Unread postby donstewart » Thu 08 Jun 2017, 12:19:13

@onlooker
I do suggest the very recently published Drawdown: The Most Comprehensive Plan Ever Proposed to Reverse Global Warming. The editor is Paul Hawken. Hawken assembled a team of experts to discuss and quantify 80 solutions to the Global Warming problem. They have a website which will be continuously updated.

Now for the caveats. I am particularly involved with the solutions relative to farming and forestry and food. So whether their evaluation of the prospects for geothermal are reasonable or not, is not something I have any particular opinion about. It turns out that farming and forestry and food offer some of the best solutions, and they do not require governments or large corporations to bring to fruition. They do involve changing consumer behavior, probably with things such as labeling. Labeling appliances and building methods (Energy Star, LEED, etc.) has been effective at low cost.

Second caveat. I am more of a skeptic about being able to substitute wind and solar electricity for internal combustion engine transportation. You can read the book and make up your own mind on that point.
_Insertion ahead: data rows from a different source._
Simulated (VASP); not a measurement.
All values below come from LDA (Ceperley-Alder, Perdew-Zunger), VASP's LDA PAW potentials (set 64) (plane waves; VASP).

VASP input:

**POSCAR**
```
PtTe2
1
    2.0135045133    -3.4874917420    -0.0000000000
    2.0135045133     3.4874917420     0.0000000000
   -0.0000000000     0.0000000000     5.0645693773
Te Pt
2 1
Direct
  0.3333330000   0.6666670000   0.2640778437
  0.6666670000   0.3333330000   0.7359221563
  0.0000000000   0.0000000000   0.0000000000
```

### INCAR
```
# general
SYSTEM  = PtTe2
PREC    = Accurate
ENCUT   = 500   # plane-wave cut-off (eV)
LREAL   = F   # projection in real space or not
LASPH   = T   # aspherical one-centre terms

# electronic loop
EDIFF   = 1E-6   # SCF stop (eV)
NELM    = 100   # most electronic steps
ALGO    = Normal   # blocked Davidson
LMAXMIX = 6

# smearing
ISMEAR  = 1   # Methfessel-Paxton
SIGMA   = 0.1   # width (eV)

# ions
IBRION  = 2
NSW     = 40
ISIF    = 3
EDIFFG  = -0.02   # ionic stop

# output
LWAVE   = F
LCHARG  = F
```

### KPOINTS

Third caveat. The book only obliquely addresses some of the totality of issues which truly sustainable or regenerative living requires. For example, they have an entry for education of girls and another for family planning. They do talk about coal and heavy metal pollution, but only obliquely. (Fish warnings have declined in my state since the coal fired power plants have been phased out.)

So maybe it is a good place to start. It is also optimistic, which may be a relief.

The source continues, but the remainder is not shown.